List Info

Thread: Default maxBufferedDocs




Default maxBufferedDocs
country flaguser name
Canada
2007-08-28 20:25:09
example/solr/conf/solrconfig.xml:

<maxBufferedDocs>1000</maxBufferedDocs>

Anyone else thinks that this might be a tad high?  lucene
ships with  
MBD==10.

-Mike

Re: Default maxBufferedDocs
user name
2007-08-30 16:33:04
> example/solr/conf/solrconfig.xml:
>
> <maxBufferedDocs>1000</maxBufferedDocs>
>
> Anyone else thinks that this might be a tad high? 
lucene ships with MBD==10.

A lot of the settings in the orriginal example config/schema
came from one 
particular index we had at CNET ... i think it would makes
sense to change 
almost any settings that have a hardcoded default in code to
match the 
hardcoded default.


-Hoss

Re: Default maxBufferedDocs
user name
2007-08-31 09:13:01
On 8/30/07, Chris Hostetter <hossman_lucenefucit.org> wrote:
> > example/solr/conf/solrconfig.xml:
> >
> >
<maxBufferedDocs>1000</maxBufferedDocs>
> >
> > Anyone else thinks that this might be a tad high? 
lucene ships with MBD==10.
>
> A lot of the settings in the orriginal example
config/schema came from one
> particular index we had at CNET ... i think it would
makes sense to change
> almost any settings that have a hardcoded default in
code to match the
> hardcoded default.

I don't think Solr should necessarily use the same defaults
as Lucene.
An MBD of 10 performed much worse for the average Solr
collection.
In the next release, I think the default should be to flush
by memory
(prob at 32MB level) since it will give good performance at
reasonable
memory usage regardless of document size.

-Yonik

Re: Default maxBufferedDocs
country flaguser name
Canada
2007-08-31 14:15:49
On 31-Aug-07, at 7:13 AM, Yonik Seeley wrote:

> On 8/30/07, Chris Hostetter <hossman_lucenefucit.org> wrote:
>>> example/solr/conf/solrconfig.xml:
>>>
>>>
<maxBufferedDocs>1000</maxBufferedDocs>
>>>
>>> Anyone else thinks that this might be a tad
high?  lucene ships  
>>> with MBD==10.
>>
>> A lot of the settings in the orriginal example
config/schema came  
>> from one
>> particular index we had at CNET ... i think it
would makes sense  
>> to change
>> almost any settings that have a hardcoded default
in code to match  
>> the
>> hardcoded default.
>
> I don't think Solr should necessarily use the same
defaults as Lucene.
> An MBD of 10 performed much worse for the average Solr
collection.
> In the next release, I think the default should be to
flush by memory
> (prob at 32MB level) since it will give good
performance at reasonable
> memory usage regardless of document size.

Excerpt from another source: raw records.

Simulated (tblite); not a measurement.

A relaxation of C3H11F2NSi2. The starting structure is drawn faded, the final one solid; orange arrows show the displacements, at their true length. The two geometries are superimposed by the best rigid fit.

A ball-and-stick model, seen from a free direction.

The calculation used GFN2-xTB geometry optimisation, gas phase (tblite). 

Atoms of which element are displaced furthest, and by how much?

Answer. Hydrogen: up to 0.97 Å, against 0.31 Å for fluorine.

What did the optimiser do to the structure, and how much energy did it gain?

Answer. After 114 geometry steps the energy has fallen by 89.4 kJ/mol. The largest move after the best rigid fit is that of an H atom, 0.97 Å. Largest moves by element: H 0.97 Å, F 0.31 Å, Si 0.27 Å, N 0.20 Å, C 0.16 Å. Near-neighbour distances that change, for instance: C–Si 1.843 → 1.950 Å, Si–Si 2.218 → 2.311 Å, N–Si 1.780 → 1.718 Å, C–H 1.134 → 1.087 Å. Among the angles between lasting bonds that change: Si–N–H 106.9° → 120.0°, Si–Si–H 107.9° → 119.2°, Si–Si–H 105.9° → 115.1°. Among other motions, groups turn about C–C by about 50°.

I agree that flush by mem is the best option, but I wasn't
sure if  
we'd end up doing a release before lucene 2.3 or not.

In general I am okay with the Solr defaults being different
from  
lucene defaults (I'd expect library code to be more
conservative).   
1000, though, is really big for decent sized docs (like web
pages  
with lots of metadata fields).  Especially since things like
token  
filters for the buffered docs get kept around until they are
flushed  
(WhitespaceTokenizer, for instance, allocates 1.2kB of
buffers per  
instance).  100, perhaps (assuming it isn't moot)?

-Mike

[1-4]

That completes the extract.